God is in the bathroom

Some people think God is in the details,
but I have come to believe that God is in the bathroom. -Anne Lamott

Last Wednesday I was at church, and I got a little nervous about the meeting I was going to (I had never been to Wednesday night meetings before), so I ducked into the bathroom and prayed. While I was there, I thought about how many times over the years I have prayed in church bathrooms, and I thought about the quote above, and I laughed. Well, I laughed in my head, at least, because I didn’t want to suddenly become “the crazy lady laughing in the next stall.”

I think the church bathroom is a good place to pray because bathrooms are usually cool (temperature-wise), there’s a place to sit down, you get privacy, and you can stay there as long as you want. And there’s toilet paper if you feel the need to cry. Our old church had really cold bathrooms, which aren’t great when it means cold toilet seats on a January morning, but are nice when you’ve let stress make you feel overheated. Our current church has two different bathrooms that I alternate between – one with lots of stalls that’s more public (when you don’t want to wallow) and one that’s behind the fellowship hall that has a rockin’ mirror that makes me look tall. (In fact, I am not the only one who uses that bathroom just for the mirror. I often find a crowd in there on Sunday mornings, just admiring.)

Besides all those practical reasons, I find church bathrooms to be one of the best places to pray because they make me stop for a minute and breathe. I sit down and breathe in the cool air and lean over until I can feel my heart pounding against my legs. I pray in the church bathroom because, despite how crazy it sounds, I have found God’s peace there too many times to ignore it. Away from the hustle and bustle of Sunday School and crowded hallways and friendly greetings (which are all good things), I find the silence I sometimes need to work out the things that God is stirring up in me, or to calm the things I’m allowing circumstances to stir up, or just snatch a minute to myself to prepare my heart for worship.

Last week I made a quick dash into the upstairs bathroom, the more public one, because I was feeling a bit overwhelmed and just needed a quick moment of prayer to myself. I sat in the stall, my eyes following the patterns of the tiles on the floor, and I thought, “I have been doing this a long time.” And that gave me courage to go to this meeting, despite the fact that it was new and I’d never done anything like it before.

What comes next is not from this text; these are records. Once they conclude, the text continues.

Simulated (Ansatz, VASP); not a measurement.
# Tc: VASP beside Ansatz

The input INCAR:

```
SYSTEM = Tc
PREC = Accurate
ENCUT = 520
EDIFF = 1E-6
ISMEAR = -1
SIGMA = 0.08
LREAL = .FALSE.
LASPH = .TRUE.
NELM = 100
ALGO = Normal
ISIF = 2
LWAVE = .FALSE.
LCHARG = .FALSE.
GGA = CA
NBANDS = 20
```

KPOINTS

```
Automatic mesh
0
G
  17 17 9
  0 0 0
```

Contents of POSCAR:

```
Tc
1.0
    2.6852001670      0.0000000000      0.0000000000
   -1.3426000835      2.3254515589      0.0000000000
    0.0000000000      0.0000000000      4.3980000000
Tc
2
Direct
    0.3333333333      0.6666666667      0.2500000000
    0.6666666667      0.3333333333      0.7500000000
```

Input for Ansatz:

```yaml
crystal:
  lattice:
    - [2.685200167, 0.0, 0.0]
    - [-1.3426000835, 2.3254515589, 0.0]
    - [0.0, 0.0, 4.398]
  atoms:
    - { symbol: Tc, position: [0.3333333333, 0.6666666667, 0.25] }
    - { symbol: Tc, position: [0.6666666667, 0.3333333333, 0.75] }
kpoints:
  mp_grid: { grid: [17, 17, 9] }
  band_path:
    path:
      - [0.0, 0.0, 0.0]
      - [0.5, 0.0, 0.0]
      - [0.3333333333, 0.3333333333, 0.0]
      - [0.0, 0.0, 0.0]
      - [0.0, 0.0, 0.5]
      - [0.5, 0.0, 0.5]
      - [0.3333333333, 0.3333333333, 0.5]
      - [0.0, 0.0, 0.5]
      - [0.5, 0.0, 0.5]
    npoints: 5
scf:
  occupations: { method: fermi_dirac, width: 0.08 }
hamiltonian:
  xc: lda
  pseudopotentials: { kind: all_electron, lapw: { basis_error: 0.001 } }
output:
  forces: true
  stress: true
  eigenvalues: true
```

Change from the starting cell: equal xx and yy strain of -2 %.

I feel like I’ve been praying in church bathrooms my whole life. I remember doing it from the time I was very small, when I would lean over and look down at my shiny Mary Janes and ask God for whatever the big thing was in my life at the time. “Bless my family,” or, “Please let my daddy get better,” or, “Let mommy not worry about money.” And I would thank God for listening, because I knew he came everywhere with me, even if the bathroom wasn’t where you’d imagine that he might want to hang out. Even when my faith has been at its most strained and I wasn’t sure it would survive, I’d step into a bathroom and the very act of being there would make me breathe and pray, even if I was just saying, “Help,” and not really expecting an answer. Until last week, I had never thought about how much I depended on those moments in the stall by myself. Or not by myself, since God was there, in the women’s restroom, with me.